Democratic congressman John Conyers Jr. urged his colleagues during a recent hearing on immigration to examine measures rooted in fact.
One of those facts, he said, is that the southern border is more secure than ever.
"Apprehension rates at the southern border have plummeted since the 1980s, and apprehensions of Mexicans specifically have reached their lowest point in nearly half a century," Conyers, a Michigan representative, said March 28.
But is Conyers right that rates have plummeted since the 1980s, and that the number of Mexicans apprehended is at the lowest in nearly 50 years?
Border patrol data and research from an independent think tank back up Conyers’ claim.
Overall apprehension numbers since the 1980s
Apprehension data is commonly regarded as a measure of illegal immigration. When apprehensions are up, it’s often thought that more people have been trying to cross the border. However, apprehensions represent events, not individuals. For example, one immigrant may have been apprehended multiple times and all those instances are added to the totals.
Border patrol made 408,870 apprehensions at the southwest border in fiscal year 2016, and while that was an increase from 2015, it’s still a fraction of the number of apprehensions routinely observed from the 1980s through 2008, said a December 2016 statement from the Department of Homeland Security.
The recession of 2008 is likely to blame for the drop-off that started that year.
Conyers' team pointed to that statement and to historical data on apprehensions at the southwest border, specifically years 1986 and 2016.
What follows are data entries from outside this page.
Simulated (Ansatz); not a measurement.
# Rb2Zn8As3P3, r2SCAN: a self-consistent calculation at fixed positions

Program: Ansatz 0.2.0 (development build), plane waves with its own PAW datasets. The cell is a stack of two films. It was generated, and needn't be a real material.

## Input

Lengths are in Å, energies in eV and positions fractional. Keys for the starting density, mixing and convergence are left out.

In 1986 there were 1.6 million apprehensions – about 1.2 million more than in 2016.
But it’s worth noting that there hasn’t been a steady decline since the 1980s. There have been increases and decreases over the years.
During the 1980s, there was an average of 1 million border patrol apprehensions at the southwest border a year. During the Obama administration, the average was below 500,000.
Apprehensions of Mexicans at the southwest border
The second part of Conyers’ claim was specifically about Mexican immigrants. He said their apprehension levels have reached their lowest point in nearly half a century, basing his statement on an April 2016 analysis by Pew Research Center.
Pew found that in 2015, border patrol conducted 188,122 apprehensions of Mexican nationals, the lowest since 1969, when 159,376 Mexicans were apprehended.
"The decline suggests unauthorized immigration flows from Mexico could be falling," Pew research reported.
Some reasons for declines in Mexican immigrants during and since the Great Recession according to Pew are: fewer jobs available, particularly in construction; stricter enforcement of immigration laws; and demographic changes in Mexico with decreases in the age of immigrants more likely to migrate. (In 2014, about 25 percent of the population was between 15 and 29 years old. In 1990, that segment was above 29 percent.)
DHS also has noted shifts in the demographics of people attempting to cross the border illegally.
Over the past 15 years, far fewer Mexicans and single adults are trying to cross illegally, the DHS noted in its December 2016 statement. But more families and children are being stopped at the border as they flee poverty and violence in Central America.
In 2014 and 2016, the number of Central Americans apprehended at the southern border outnumbered the number of Mexicans, DHS said.
Conyers said, "Apprehension rates at the southern border have plummeted since the 1980s, and apprehensions of Mexicans specifically have reached their lowest point in nearly half a century."
In recent years, average apprehension numbers have been below 500,000. In the 1980s, they averaged 1 million. A nonpartisan think tank found that the number of apprehensions of Mexicans in fiscal 2015 was the lowest since 1969. It’s worth noting that there have been some ups and downs in the numbers. But overall, the decline has been notable.
We rate Conyers’ statement Mostly True.